611.5131/1065

Memorandum by the Secretary of State

The French Ambassador called to say goodbye before leaving for a six weeks’ visit to Paris. He made reference to our trade agreement conversations and again assured me that he would exert his best efforts with his government to secure a substantial trade agreement with this country; he added that it would be difficult in the present political situation to secure an extensive trade arrangement, but that he hoped it would be sufficiently substantial to be received and appraised [Page 215] to a satisfactory extent by other countries as well as his own.

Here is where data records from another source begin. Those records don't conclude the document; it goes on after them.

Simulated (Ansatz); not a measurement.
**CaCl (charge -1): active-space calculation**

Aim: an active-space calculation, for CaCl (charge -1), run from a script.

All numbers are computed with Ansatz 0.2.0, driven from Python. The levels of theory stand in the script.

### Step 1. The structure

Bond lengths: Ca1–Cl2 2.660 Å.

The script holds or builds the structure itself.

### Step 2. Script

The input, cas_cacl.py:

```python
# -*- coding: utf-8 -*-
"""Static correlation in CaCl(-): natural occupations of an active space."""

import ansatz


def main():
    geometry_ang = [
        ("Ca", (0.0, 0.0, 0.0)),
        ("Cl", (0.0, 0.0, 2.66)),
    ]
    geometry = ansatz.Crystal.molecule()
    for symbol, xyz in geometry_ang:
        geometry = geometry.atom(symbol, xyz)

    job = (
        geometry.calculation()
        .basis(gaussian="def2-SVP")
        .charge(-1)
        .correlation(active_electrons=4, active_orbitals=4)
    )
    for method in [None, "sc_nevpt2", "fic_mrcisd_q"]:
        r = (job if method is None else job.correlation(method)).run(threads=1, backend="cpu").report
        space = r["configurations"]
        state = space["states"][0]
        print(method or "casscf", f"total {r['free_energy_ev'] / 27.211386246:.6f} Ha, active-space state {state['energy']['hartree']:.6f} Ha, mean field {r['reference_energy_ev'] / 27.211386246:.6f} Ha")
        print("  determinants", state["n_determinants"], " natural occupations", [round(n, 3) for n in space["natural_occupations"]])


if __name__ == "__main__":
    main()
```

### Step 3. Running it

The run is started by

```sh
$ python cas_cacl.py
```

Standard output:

I expressed much satisfaction at the fine cooperation the Ambassador had been giving in support of the development of liberal commercial policy, together with the hope that his efforts in Paris might be crowned with success. I also very earnestly remarked that his government and mine had an epochal opportunity for service, for the reason that if the present program for the restoration of international trade which my government was carrying forward should break down and fail, the consequences would be unthinkable, because nations then would drift further in the direction of isolation in every economic line with all of the hurtful consequences that would inevitably result. I emphasized the point that the real and single major objective of our present economic program was not the narrow and temporary trade advantages which the country might acquire by giving its whole attention to driving trade bargains or opportunities bilaterally with first one country and then another, but it was the broader proposal which, by a number of examples of trade agreements, might induce other countries to proceed simultaneously with the United States in lowering trade barriers to a reasonable extent so that the immense volume of normal international trade might be restored, with the result that mine and other important countries like France would have many times the volume of international trade that they had now under bilateral methods or could ever hope to have under such narrow and limited methods of trading.

The Ambassador, of course, was in hearty personal accord with my views and again assured me that he would exert every effort with his government to promote and bring about at least a substantial trade agreement between our two countries. He expressed himself as hopeful that this could be done, although he cautioned me repeatedly that we should not expect an arrangement that would be sweeping or broad in its extent as a first step.